JERUSALEM (AP) -- Israeli settlers from an unauthorized West Bank outpost said Monday they reached a deal with the country's government to allow them to stay put for two more years, despite Israeli Supreme Court orders to evacuate them next month.
The Migron settlement, built in 2001 on what authorities say is private Palestinian land, is seen as a test case for the Israeli government's resolve -- or lack thereof -- concerning unauthorized settlement outposts.
Israel will build an entirely new settlement on a nearby hilltop to house the evicted Migron dwellers, said Itay Chemo, spokesman of the Migron settlement. The decision comes despite an Israeli promise to the U.S. that it would not initiate new settlements in the West Bank, nor expand existing ones.
"We think it is a victory," Chemo said. "Finally there is an agreement to bring about justice, not just to destroy, and to take a little bit of national responsibilty."

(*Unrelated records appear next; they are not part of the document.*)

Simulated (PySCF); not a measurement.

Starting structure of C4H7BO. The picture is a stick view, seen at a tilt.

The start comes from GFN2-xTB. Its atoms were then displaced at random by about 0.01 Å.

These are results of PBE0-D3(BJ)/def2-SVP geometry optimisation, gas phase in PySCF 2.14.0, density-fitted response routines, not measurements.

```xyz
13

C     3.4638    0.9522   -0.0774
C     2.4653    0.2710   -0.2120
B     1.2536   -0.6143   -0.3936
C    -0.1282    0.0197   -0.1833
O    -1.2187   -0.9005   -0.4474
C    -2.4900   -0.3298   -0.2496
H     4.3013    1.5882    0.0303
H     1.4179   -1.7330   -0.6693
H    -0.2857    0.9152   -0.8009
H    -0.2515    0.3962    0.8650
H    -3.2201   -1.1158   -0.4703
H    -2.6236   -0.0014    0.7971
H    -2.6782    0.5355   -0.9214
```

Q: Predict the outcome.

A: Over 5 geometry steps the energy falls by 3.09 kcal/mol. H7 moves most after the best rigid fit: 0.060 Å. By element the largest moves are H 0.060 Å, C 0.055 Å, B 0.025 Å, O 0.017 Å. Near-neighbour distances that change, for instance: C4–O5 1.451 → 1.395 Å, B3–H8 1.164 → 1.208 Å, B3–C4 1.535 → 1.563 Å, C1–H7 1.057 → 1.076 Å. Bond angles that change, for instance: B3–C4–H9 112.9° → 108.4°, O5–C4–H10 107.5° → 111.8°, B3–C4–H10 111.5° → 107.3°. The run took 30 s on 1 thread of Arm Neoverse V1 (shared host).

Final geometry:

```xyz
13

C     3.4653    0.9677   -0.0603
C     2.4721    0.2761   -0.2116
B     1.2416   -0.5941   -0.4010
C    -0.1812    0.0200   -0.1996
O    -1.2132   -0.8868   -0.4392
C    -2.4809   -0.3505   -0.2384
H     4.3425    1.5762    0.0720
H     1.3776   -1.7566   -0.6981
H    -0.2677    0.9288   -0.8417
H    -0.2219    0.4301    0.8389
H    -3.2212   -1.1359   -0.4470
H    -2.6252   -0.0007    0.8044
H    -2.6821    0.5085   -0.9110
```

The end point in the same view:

He said a government representative reached an agreement with Migron settlers to delay their eviction until Israel finishes building the new settlement, which will take about two years and three months to complete.
He said that the government representative, Benny Begin, also promised that the evacuated outpost would be put to public use, such as for agriculture or tourism. Begin was unavailable for comment.
An Israeli government spokesman could not confirm the deal, which needs Supreme Court approval.
Israel promised the U.S. in 2003 to dismantle Migron and dozens more unauthorized settler outposts built on land Palestinians claim for a future state. But it has flouted that promise.
Migron was built in 2001 on what authorities say is private Palestinian land. Settlers say no Arab plaintiffs have yet proved land ownership. They say they have a God-given right to populate the West Bank.
The Israeli dovish group Peace Now objected to the proposal.